Search code examples
apache-kafkaapache-kafka-connectstrimzi

How many kafka connect clusters are optimal?


I use Kafka with Strimzi operator and I am wondering if there is a optimal number of kafka connect clusters I should make. I have a medium sized infrastructure with around 50 different business logic use cases so I created 50 kafka clusters - one for each.

Now this naming is a bit strange, but in Strimzi "cluster" is actually of type KafkaConnect.

The reasons for creating more "clusters" are:

  • these kafka connects have group.id so it's easier long term if I just have 1 cluster for each use case.
  • security, because each cluster has its own user.

Is this approach wrong or is it OK?


Solution

  • I do not think there is a simple yes or no answer to this. Each mode has some pros and some cons.

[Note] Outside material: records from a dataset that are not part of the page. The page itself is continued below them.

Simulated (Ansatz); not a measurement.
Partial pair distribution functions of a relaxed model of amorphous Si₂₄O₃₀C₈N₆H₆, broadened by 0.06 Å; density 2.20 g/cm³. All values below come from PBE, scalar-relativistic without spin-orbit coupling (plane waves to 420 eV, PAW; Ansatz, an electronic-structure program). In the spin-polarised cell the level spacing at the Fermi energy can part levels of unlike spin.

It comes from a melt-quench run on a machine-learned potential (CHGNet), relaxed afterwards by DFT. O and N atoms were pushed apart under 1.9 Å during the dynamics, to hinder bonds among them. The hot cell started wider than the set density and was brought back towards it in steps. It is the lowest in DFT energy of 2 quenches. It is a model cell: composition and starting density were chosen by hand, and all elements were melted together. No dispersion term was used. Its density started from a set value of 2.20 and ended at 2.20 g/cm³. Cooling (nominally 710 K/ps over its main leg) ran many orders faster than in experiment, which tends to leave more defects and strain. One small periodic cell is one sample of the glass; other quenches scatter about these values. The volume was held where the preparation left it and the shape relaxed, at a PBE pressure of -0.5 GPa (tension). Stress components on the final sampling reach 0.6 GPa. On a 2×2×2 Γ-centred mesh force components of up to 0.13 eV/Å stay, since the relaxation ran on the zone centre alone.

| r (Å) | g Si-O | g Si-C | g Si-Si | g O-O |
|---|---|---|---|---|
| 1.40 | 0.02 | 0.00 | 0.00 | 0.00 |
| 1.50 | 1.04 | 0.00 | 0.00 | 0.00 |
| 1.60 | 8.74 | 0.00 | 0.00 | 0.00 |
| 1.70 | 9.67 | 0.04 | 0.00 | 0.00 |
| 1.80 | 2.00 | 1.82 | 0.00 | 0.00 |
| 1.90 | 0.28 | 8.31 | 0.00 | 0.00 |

    Running separate Connect clusters for each project has a lot of advantages:

    • Better isolation of resources: you can say how much CPU and memory you give to the Connect cluster used by this project. With one shared cluster, you cannot control how much CPU or memory will each project get.
    • Better security isolation: The various user credentials used by one project will not be easily accessible by other projects.
    • Less interdependencies between the projects: With each project having their own Connect cluster, it is much easier for them to for example use different versions of the same connector. With one big cluster, they would all need to use the same version of any connector.
    • Less disruption: A rolling update needed for one project (e.g. to add a new connector plugin) would not affect all the other projects.

    But the shared cluster has also some advantages:

    • Smaller running costs: With many separate Connect clusters, the sum of all resources used by them will be likey higher than with one big cluster because of the overhead per-Connect-cluster as well as the JVM overhead.
    • Easier operations: Strimzi should make it easier for you to manage the clusters. But it might still be easier to monitor one big cluster than 50 small clusters.
    • Less overhead in the Kafka brokers: As each Connect cluster will have its own topics and partitions, you will have 50-times more topics and partitions in your Kafka cluster compared to having one big cluster just to run the Connects. So this will put some increased load on the Kafka brokers as well.

    But I'm afraid that at the end, it is up to you to pick which mode you prefer. There are many users who love that they can save the resources with one big Connect cluster. But there are also many users who actually want to have a separate cluster for each Connector or each project as well. So it depends on what is more important for you from all the pros and cons.